Hello,
I'm currently working on a word prediction in Java. For this, I'm using a NGram based model, but I have some memory issues...
In a first time, I had a model like this :
public class NGram implements Serializable {
private static final long serialVersionUID = 1L;
private transient int count;
private int id;
private NGram next;
public NGram(int idP) {
this.id = idP;
}
}
But it's takes a lot of memory, so I thought I need optimization, and I thought, if I have "hello the world" and "hello the people", instead of get two ngram, I could keep in one that keep "Hello the" and then have two possibilty : "people" and "world".

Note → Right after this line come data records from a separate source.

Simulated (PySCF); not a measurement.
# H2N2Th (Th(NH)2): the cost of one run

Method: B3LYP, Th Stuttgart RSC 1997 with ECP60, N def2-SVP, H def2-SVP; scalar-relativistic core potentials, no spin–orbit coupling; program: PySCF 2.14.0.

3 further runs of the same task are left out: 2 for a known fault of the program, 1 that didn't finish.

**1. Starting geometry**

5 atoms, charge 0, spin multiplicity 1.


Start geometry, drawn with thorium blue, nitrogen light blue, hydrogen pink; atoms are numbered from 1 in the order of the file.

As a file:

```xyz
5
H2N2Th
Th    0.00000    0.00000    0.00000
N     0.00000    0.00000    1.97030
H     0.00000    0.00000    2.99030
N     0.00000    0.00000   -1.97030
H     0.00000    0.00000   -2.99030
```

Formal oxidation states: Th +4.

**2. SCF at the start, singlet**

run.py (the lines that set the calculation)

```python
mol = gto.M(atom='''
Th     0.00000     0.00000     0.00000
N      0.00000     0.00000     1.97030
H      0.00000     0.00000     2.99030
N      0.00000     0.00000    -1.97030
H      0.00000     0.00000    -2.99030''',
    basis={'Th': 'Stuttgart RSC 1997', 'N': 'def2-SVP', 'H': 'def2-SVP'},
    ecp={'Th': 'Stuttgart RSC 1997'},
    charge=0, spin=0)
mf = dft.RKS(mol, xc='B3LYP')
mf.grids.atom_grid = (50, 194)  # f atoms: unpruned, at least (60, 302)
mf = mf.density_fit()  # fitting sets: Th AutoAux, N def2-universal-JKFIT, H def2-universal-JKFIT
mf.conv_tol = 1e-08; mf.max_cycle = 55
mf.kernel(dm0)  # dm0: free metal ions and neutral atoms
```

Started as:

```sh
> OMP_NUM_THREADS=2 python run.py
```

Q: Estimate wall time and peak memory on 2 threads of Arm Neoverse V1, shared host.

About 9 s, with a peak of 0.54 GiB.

To be more clear, this is my new model :
public class BNGram implements Serializable {
private static final long serialVersionUID = 1L;
private int id;
private HashMap<Integer,BNGram> next;
private int count = 1;
public BNGram(int idP) {
this.id = idP;
this.next = new HashMap<Integer, BNGram>();
}
}
But it seems that my second model consume twice more memory... I think it's because of HashMap, but I don't how to reduce this? I tried to use different Map implementations like Trove or others, but it don't change any thing.
To give you a idea, for a text of 9MB with 57818 different word (different, but it's not the total number of word), after NGram generation, my javaw process consume 1.2GB of memory... If I save it with GZIPOutputStream, it takes arround 18MB on the disk.
So my question is : how can I do to use less memory ? Can I make something with compression (as the Serialization). I need to add this to a other application, so I need to reduce the memory usage before...
Thanks a lot, and sorry for my bad english...
ZiMath